La Costa developer Merv Adelson dead at 85

After long lawsuit, and denial, he admitted he had mob ties

The Vanity Fair article in which Merv Adelson admitted his mob ties, January 31, 2013
  • The Vanity Fair article in which Merv Adelson admitted his mob ties, January 31, 2013

Merv Adelson, one of the co-founders of La Costa, is dead at age 85, according to a story yesterday (September 9) on deadline.com.

Irwin Molasky

Irwin Molasky

Adelson, co-founder of Lorimar Television and former spouse (twice) of TV star Barbara Walters, developed La Costa along with other Las Vegas notables, including Moe Dalitz (a longtime Prohibition and Vegas gangster), Allard Roen, and Irwin Molasky (who, as Matt Potter of the Reader has pointed out, is now building offices for the FBI).

Allard Roen

Allard Roen

Adelson was an integral part of the history San Diego would like to forget — how mob money developed much of the county. Dalitz, Roen, Molasky, and Adelson were primary developers of La Costa, the resort in Carlsbad. Lowell Bergman, who now holds a chair in investigative journalism at UC-Berkeley, joined with another writer to pen a 1975 article, "La Costa: The Hundred-Million Dollar Resort with a Criminal Clientele," for Penthouse magazine.

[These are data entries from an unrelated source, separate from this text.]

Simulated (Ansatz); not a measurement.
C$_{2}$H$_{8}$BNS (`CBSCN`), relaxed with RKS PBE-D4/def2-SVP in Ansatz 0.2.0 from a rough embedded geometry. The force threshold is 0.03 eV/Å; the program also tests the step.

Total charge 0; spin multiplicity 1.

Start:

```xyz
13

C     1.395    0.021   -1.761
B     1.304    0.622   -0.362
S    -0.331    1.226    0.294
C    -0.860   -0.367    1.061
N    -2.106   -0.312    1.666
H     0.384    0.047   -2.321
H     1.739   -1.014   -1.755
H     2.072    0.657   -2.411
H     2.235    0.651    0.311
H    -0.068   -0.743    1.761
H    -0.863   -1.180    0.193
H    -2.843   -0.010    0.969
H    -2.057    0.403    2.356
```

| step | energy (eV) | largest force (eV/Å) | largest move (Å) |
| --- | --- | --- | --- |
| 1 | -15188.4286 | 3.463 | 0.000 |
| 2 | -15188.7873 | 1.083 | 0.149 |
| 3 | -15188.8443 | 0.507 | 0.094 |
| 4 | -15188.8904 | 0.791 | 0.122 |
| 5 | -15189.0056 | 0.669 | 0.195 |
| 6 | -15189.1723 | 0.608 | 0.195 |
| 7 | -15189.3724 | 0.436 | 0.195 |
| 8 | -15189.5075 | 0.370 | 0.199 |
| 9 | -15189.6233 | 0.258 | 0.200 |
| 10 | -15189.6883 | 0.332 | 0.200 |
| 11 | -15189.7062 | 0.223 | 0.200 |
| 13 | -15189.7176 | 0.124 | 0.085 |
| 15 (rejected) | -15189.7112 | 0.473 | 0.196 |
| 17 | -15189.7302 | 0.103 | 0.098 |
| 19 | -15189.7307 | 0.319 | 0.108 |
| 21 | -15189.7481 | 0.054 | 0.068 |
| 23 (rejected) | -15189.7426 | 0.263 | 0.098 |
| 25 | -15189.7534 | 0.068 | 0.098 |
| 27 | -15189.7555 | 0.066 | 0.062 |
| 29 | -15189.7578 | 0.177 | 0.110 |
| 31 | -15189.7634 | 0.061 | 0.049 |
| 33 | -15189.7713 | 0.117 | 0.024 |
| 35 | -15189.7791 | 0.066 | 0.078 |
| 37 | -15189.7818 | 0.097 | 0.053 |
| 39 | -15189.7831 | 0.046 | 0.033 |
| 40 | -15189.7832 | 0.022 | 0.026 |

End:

The four Vegas men filed a $522 million libel suit that dragged on, essentially, for ten years. The attorney who pinned down the four men's ties to organized crime, Mike Aguirre, now operates in San Diego and was once city attorney. The jury sided with Penthouse. But the suit had dragged on for so long that both sides agreed in 1985 to make insincere compliments about the other and pay their portion of the costs, said to be around $20 million. They did not make payments to each other.

In 2013, Adelson shocked people by telling Vanity Fair that he knew he had had mob associations.

Moe Dalitz

Moe Dalitz

"I enjoyed a very close relationship with Moe Dalitz," Adelson told the magazine. Longtime gangster Dalitz was known as the "Godfather of Las Vegas," the iron man who enforced peace among the mob families. "So I know you're thinking, 'How do you account, Merv, for the fact that Moe Dalitz was a mob boss? All I can say is, in all the years I knew Moe, we never discussed anything criminal." Said Adelson, "I began thinking about leaving Las Vegas. I wanted to get away from the Mafia."

On January 30 of this year, Bergman sued Adelson and Molasky in San Diego Superior Court for malicious prosecution. I called Bergman yesterday.

Lowell Bergman

Lowell Bergman


"The lawsuit is dead," Bergman said, particularly now that Adelson is also dead. "The suit was filed 38 years beyond the statute of limitations," he chuckled. He said, "[I] never thought I would live long enough" to see Adelson admit his mob ties. Bergman remembered hours and hours of depositions and hearing Adelson and the others claim over and over that they had no mob ties.

C. Arnholt Smith was Nixon's first big contributor back in 1946 and was alone with him on election night in 1968.

C. Arnholt Smith was Nixon's first big contributor back in 1946 and was alone with him on election night in 1968.

Interim La Costa loans were made by San Diego's U.S. National Bank, controlled by C. Arnholt Smith, whom the San Diego Union had named "Mr. San Diego of the Century." He was later convicted of finance-related crimes and spent time in custody.

While he was in San Diego, writing for an alternative publication, Bergman had dug into real estate records to find that the Swiss-based Cosmos Bank had been involved in the La Costa financing. The Cosmos Bank, closed down by joint action of the U.S. and Swiss governments in the mid-1970s, had numerous mob clients. Cosmos loaned money to San Diego builder Irvin J. Kahn for the development of Rancho Penasquitos. Cosmos also loaned money to U.S. Financial, a San Diego–based real estate conglomerate that was in essence an accounting fraud. Its top executives went to prison after U.S. Financial collapsed.

On July 18, 2012, I wrote a column for the Reader showing that Richard Nixon had a secret account at the Cosmos Bank.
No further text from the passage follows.